Saturday, December 11, 2004

Bobo is Such an Idiot (Redux)

Thanks to Attaturk for establishing a good theme for the day, so here's my two pennies.

This is how Bobo starts off:

Before we get lost in the policy details, let's be clear about what this Social Security reform debate is really about. It's about the market. People who instinctively trust the markets support the Bush reform ideas, and people who are suspicious oppose them.


You know, from my perspective, it isn't that I don't trust markets. I trust them so far. I just don't have blind faith in them and know that the stock market can lose money as well as it can make money, or as Krugman said yesterday:

For it is now apparent that the Bush administration's privatization proposal will amount to the same thing: borrow trillions, put the money in the stock market and hope.


BoBo makes me want to scream when he adds that people who disfavor Bush's prescription as "Popul[ist]", "Antibusiness", and "Michael Moore-ism" which will leave liberals deeper in the hole. In other words, we have to debate not whether to have private accounts but only to what extent, otherwise we doom ourselves to be further marginalized in the process.

Lets remind Bobo, with teeth tightly clenched, instead of calling him names, what his colleague said yesterday:

Even so, if personal investment accounts were invested in Treasury bonds, this whole process would accomplish precisely nothing. The interest workers would receive on their accounts would exactly match the interest the government would have to pay on its additional debt. To compensate for the initial borrowing, the government would have to cut future benefits so much that workers would gain nothing at all.


Now dueling experts:

BoBo:

The White House is heading toward a reform plan that would tie the benefit levels to prices rather than wages, which is a serious benefit cut. It would then use the power of the markets to compensate retirees for those cuts and to create a reserve fund to make the system solvent.

The government would essentially borrow at 2 percent in real terms, invest that money through regulated private accounts in the market and get a return, based on conservative historical averages, of about 4.6 percent. Those returns would, over time, cover the $11 trillion in liabilities that threaten to bring down the system.


The right-honorable Professor:

How, then, can privatizers claim that they could secure the future of Social Security without raising taxes or reducing the incomes of future retirees? By assuming that workers would invest most of their accounts in stocks, that these investments would make a lot of money and that, in effect, the government, not the workers, would reap most of those gains, because as personal accounts grew, the government could cut benefits.

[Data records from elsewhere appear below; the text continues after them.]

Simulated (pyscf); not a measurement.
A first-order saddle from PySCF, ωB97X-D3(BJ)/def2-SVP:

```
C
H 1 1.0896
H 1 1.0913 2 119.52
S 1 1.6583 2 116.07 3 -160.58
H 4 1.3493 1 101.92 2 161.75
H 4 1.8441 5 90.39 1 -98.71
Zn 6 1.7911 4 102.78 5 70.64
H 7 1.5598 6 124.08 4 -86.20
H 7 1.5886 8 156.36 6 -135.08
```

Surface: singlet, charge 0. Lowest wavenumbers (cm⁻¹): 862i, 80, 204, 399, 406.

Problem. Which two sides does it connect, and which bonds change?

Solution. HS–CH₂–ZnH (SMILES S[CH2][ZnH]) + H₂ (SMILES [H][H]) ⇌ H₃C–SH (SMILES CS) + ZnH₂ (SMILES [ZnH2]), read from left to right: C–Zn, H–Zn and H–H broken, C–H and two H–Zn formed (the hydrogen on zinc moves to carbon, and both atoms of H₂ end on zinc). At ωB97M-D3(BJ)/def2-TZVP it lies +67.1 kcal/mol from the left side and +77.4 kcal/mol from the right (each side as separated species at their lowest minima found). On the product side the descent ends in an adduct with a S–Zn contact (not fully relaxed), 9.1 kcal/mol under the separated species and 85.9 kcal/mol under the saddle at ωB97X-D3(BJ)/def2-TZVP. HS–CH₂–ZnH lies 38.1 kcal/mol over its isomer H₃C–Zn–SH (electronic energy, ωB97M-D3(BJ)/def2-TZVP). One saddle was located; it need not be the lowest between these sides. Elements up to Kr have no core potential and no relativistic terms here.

We can argue at length about whether the high stock returns such schemes assume are realistic (they aren't), but let's cut to the chase: in essence, such schemes involve having the government borrow heavily and put the money in the stock market. That's because the government would, in effect, confiscate workers' gains in their personal accounts by cutting those workers' benefits.


Bobo:

People who think the markets are a rigged game, or who think financial profits are just paper profits, won't like this approach. But the fact is that over the next decade - whether we are talking about pensions, health care or even schools - the central argument is not going to be over whether to apply market competition to these problems. It's going to be over how to structure competition to produce the most dynamic results.


And finally, the very good economist from Princeton:

First, financial markets would, correctly, treat the reality of huge deficits today as a much more important indicator of the government's fiscal health than the mere promise that government could save money by cutting benefits in the distant future.

After all, a government bond is a legally binding promise to pay, while a benefits formula that supposedly cuts costs 40 years from now is nothing more than a suggestion to future Congresses. Social Security rules aren't immutable: in the past, Congress has changed things like the retirement age and the tax treatment of benefits. If a privatization plan passed in 2005 called for steep benefit cuts in 2045, what are the odds that those cuts would really happen?

Second, a system of personal accounts, even though it would mainly be an indirect way for the government to speculate in the stock market, would pay huge brokerage fees. Of course, from Wall Street's point of view that's a benefit, not a cost.

There is, by the way, a precedent for Bush-style privatization. One major reason for Argentina's rapid debt buildup in the 1990's was a pension reform involving a switch to individual accounts - a switch that President Carlos Menem, like President Bush, decided to finance with borrowing rather than taxes. So Mr. Bush intends to emulate a plan that helped set the stage for Argentina's economic crisis.

If Mr. Bush were to say in plain English that his plan to solve our fiscal problems is to borrow trillions, put the money into stocks and hope for the best, everyone would denounce that plan as the height of irresponsibility. The fact that this plan has an elaborate disguise, one that would add considerably to its costs, makes it worse.


So we're right back where we started, the pasty faced putz BoBo, sorry I slipped on the name-calling, wringing his hands about how the Republicans have it right and the Democrats better get in the game or get left behind. It seems the first real battle is being joined. Let's hope that our leadership in Congress adheres to the professor's view rather than BoBo's or we're in real trouble.